Peter Espeut | A more genuine Christmas this year
Christmas belongs to Christians, who created the feast to celebrate the great mystery of the Incarnation. The idea that God could take on flesh and become human is unthinkable to the Jewish mind: God – pure spirit – was “wholly other” to fleshy humanity. How could the creator who existed above matter (transcendence) actually become part of his creation (immanence)?
Worse: how could God – the author of all life – die? If God becoming human was an illogical contradiction, the execution of God by humanity was pure poppycock and nonsense! Paul of Tarsus – that great Jewish scholar and Pharisee – put it well: “we preach Christ crucified, a stumbling block to the Jews and foolishness to the Gentiles”.
The biblical doctrine of the Incarnation [“The Word became flesh and dwelt amongst us” (John 1:14)] has indeed been a stumbling block for centuries. Just as there are many who deny that Jesus is true God, there are even more who do not believe that he is true man. Those many who teach that human beings are fundamentally evil, with carnal minds, could never believe that Jesus is genuinely human; they believe that his humanity is overpowered by his divinity and, therefore, he is not really human like us.

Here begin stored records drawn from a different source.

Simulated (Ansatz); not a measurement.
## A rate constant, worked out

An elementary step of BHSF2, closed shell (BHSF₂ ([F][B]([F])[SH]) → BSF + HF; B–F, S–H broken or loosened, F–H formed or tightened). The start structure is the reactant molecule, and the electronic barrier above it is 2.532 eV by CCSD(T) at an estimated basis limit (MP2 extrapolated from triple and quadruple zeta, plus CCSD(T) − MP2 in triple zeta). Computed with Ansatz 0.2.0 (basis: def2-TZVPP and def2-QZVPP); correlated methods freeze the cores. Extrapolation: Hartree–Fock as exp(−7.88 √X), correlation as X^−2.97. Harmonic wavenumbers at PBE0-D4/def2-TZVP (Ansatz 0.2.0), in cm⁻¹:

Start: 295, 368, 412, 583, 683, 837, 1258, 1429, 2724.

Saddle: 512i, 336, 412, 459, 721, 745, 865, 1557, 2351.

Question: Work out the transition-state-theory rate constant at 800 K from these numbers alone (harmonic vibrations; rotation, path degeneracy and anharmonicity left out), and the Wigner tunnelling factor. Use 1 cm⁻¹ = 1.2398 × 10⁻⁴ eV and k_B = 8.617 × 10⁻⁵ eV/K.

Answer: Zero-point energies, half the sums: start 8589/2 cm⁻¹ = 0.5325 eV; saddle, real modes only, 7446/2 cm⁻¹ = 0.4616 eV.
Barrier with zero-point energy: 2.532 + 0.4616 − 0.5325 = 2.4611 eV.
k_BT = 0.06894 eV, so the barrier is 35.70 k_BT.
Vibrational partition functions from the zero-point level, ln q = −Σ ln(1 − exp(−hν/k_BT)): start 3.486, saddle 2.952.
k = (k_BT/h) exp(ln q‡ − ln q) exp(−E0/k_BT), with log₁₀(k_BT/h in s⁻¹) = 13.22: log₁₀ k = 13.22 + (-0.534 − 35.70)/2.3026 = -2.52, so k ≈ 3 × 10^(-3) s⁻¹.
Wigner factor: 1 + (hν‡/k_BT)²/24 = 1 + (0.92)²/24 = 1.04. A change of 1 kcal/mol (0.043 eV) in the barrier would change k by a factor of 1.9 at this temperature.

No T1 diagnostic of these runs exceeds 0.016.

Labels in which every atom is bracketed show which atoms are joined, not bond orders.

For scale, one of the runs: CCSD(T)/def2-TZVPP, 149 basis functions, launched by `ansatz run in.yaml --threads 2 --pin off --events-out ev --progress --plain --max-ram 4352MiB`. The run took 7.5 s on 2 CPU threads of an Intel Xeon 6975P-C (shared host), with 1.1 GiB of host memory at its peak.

If God became truly human, then humanity is fundamentally good, since God is the essence of goodness. Jesus could have sinned but did not – not because he was God but because he was fully human. He used his gift of free will – the same gift given to every human – to always choose to do what is right. Our challenge as Christians is to take Jesus as our model – to become as fully human as we can be, by using our free will to choose correctly in every situation. We are truly created in the image and likeness of God.
LIBERATION FROM THE EVIL
God becoming human is therefore something to celebrate robustly, for that event announces the liberation of humanity from the clutches of the evil one. It is indeed good news – glad tidings of great joy! What a gift!
Mainstream Christianity is clear that Jesus was not born on December 25; no one knows when Jesus was born – not even the time of year. But since we wish to celebrate the Incarnation, a day was selected using theological criteria.
Theologically (and poetically), the world was said to be in darkness before the coming of the Redeemer, who would be the light of the world (see John 1). The darkest day of every year (the day with the longest night) is December 21 (the winter solstice), and so it made sense to celebrate Christmas after that day – when (poetically) the light began to conquer the darkness.
Different cultural practices grew up around the celebration of Christmas in Europe and elsewhere. In countries with snow in December, evergreen trees are a stark and beautiful symbol of life in the midst of forests of bare leafless trees. Evergreen trees became a symbol of life amidst death – a perfect symbol to be associated with Christmas.
We have no snow in Jamaica, but we imported the tradition of Christmas trees anyway, along with other Christmas traditions from other lands, including the singing of Christmas songs (carols), Christmas dinner, and gift-giving. Many Jamaicans not so close to religious practice identify Christmas less with the Incarnation and its profound implications, and more with lights, food, drink, Grand Market, and Christmas bonuses. “Christmas a come, me wan’ mi lama”. One could say that pagans have captured Christmas, and turned it into a marketplace and a festival of bacchanalia.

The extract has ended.